We recently ran a series of School Prayer Spaces at St James’ school and one of the spaces, Tardis Prayers, was a chance to wonder what we might be doing in 10, 20 or even 40 years’ time. The concept of such a huge time scale was daunting for some, but all of the children gave a bit of thought to what they hoped for.

I was expecting a lot of desires for becoming famous celebrities, and we did get our share of that – the famous footballers, dancers, singers, rappers and You Tubers (you’ll have to look that up if you’re not sure what it involves) and of course there were plenty of the more traditional careers of becoming a teacher, policeman, lawyers, engineers or vets. Then there were the more unusual and unlikely roles – to be the President of America or the Queen, and my particular favourite, to be a parrot trainer and to own a parrot.

However, there were others that thought more about the type of people they wanted to be – a person who helps homeless people, to help end world hunger and all wars, to be caring and loving – summed up in one request, ‘To God. I love the world. Please help us to be kind and in peace and together.’ We even had one potential Missionary named Chloe. She said, ‘When I am older I would like to travel around the world to poor countries like Haiti. I would like to go and help them and do church sessions. I would really like to see Daphne, my sponsored child’.

What all of this did show was that even our youngest members of society have ambitions and I think it’s true that most people regardless of their age, want to know what their purpose is in life and how they are going to achieve it. In his letter to the people of Rome, Paul is explaining that he has found just that and he lays out a path for others to discover theirs.

Paul had huge ambitions for mission. He knew very clearly that his mission was to the Gentiles, the non-Jewish sections of society, and the wider groups of people out of that small area in the Middle East. A mission that stretched across the Mediterranean region as far as we know to Spain. The edges of the known world to some extent

To personally take the gospel where people had never heard it, where Christ had never been named and it was not the same one given to everyone. Paul was called to stay in Jerusalem, Apollos was a build on other’s foundations kind of disciple, a bit like one of our Tardis prayers which was to take Bill Gates place to own Microsoft. In addition this was a new development for Paul, to go to these new uninformed people and places because at the beginning he had spent a lot of time in Jewish synagogues, teaching church leader, but now, at this point in his life he had narrowed his ambition down to a specific ministry focus, like a funnel that had started broad.
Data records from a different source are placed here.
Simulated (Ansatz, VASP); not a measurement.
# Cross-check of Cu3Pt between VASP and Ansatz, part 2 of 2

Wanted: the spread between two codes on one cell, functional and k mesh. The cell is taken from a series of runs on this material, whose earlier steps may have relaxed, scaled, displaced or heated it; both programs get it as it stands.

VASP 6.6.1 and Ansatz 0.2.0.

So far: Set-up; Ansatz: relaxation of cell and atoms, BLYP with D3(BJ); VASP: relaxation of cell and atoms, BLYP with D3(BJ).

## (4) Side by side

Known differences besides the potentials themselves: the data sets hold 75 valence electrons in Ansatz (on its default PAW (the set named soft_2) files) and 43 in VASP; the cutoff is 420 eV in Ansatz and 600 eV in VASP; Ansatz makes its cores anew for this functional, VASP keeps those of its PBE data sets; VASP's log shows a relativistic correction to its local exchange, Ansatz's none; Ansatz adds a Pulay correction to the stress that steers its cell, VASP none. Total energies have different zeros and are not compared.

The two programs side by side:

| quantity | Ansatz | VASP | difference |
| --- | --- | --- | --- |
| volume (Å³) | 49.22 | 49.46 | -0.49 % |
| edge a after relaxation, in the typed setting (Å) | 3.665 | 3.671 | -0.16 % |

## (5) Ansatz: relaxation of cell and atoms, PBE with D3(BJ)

How though, do you know specifically what God’s purpose is for us? Well we should notice that Paul grounds his purpose in what God has declared as his own purpose through the Scriptures,

Thus I make it my ambition to proclaim the good news, not where Christ has already been named, but as it is written,

‘Those who have never been told of him shall see,
and those who have never heard of him shall understand.

Many people though whilst trying to figure out the will of God for their own lives, haven’t stopped to ask what God’s purpose is in the world. We could be the best teacher, the best lawyer, the best volunteer in the world, all great ambitions, but are their agendas the same as God’s agenda? We can be very sensitive to the needs of the world, wanting to make a difference, to relieve suffering, and that is a good ambition, but the greatest need in the world is for people to hear about Jesus, because eternal suffering would be an even greater form of suffering.

What Paul was being called to do may not be what we are called to do, but we can try to identify what it is by sensing the gifts of the Holy Spirit within us, and whatever the gifts are that we have to interpret them in the light of the bigger picture of God’s purposes stated in his word – to get the gospel to the ends of the earth!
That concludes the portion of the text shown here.